Peace, peacebuilding and reconciliation
Research at the Department related to the topic of peace, peacebuilding and reconciliation.
The Legacy of Rebel Governance
Project Period: 2016–2021
What are the short- and long-term effects of rebel governance in civil war? This dissertation project explores the role of rebel-civilian relations in civil war in accounting for postwar outcomes such as postwar violence, demobilisation trajectories, and postwar statebuilding, focusing on cases in Africa. The project focuses on the institutions and practices that rebel groups maintain to manage their relations with civilians in civil war, employing mainly qualitative methods and data collection through fieldwork. The main case is Côte d’Ivoire.

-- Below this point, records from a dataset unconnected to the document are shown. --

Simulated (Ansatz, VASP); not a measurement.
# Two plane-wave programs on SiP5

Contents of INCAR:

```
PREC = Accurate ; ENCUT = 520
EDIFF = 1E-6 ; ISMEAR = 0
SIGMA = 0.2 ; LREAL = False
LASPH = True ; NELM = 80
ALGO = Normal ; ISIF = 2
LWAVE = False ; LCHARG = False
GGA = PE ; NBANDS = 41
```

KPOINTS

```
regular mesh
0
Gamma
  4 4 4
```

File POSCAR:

CEASEFIRES AND THE DYNAMICS OF VIOLENCE IN WAR ZONES
Project Period: 2019–2021
How do ceasefire agreements shape the trajectory of violence in civil war zones? Under what conditions do they stop the killing, and when do they open up new front lines and trigger shifts in the actors, forms, and locations of violence instead? In this project we create a global dataset of all ceasefires in civil wars between 1989 and 2020 to investigates these questions.
Women, war trauma and peacebuilding
Project Period: 2015-2019
In this project, we seek to investigate the challenges of post-conflict peace-building processes by studying the complex (and possibly gendered) relationships between war-related trauma and attitudes towards peace-building, trust and co-existence after war. More specifically, the project investigates whether gendered differences in war trauma may have a direct link to the prevalence of psychological health problems such as PTSD and depression, which – in turn – may become significant hurdles to peacebuilding in the post-conflict phase.
Durable Resolution of Communal Conflicts
Project Period: 2010 – ongoing
How is sustainable peace achieved in situations of local communal conflict? This project explores the role of the state and non-state actors in addressing such conflicts, focusing on cases in Africa. It investigates the dynamics between local conflict resolution processes and central government strategies, employing both qualitative and quantitative methods. Case studies focus on communal conflicts in Kenya.
Ending Atrocities: Third Party Interventions into Civil Wars
Project Period: 2015 - 2020
This project aims to explore the role of third parties in civil war, with a particular emphasis on evaluating a broad set of measures to end atrocities and violent conflicts with disastrous consequences for the civilian population.
Causes of Peace – The Botswana, Zambia and Malawi “Zone of Peace”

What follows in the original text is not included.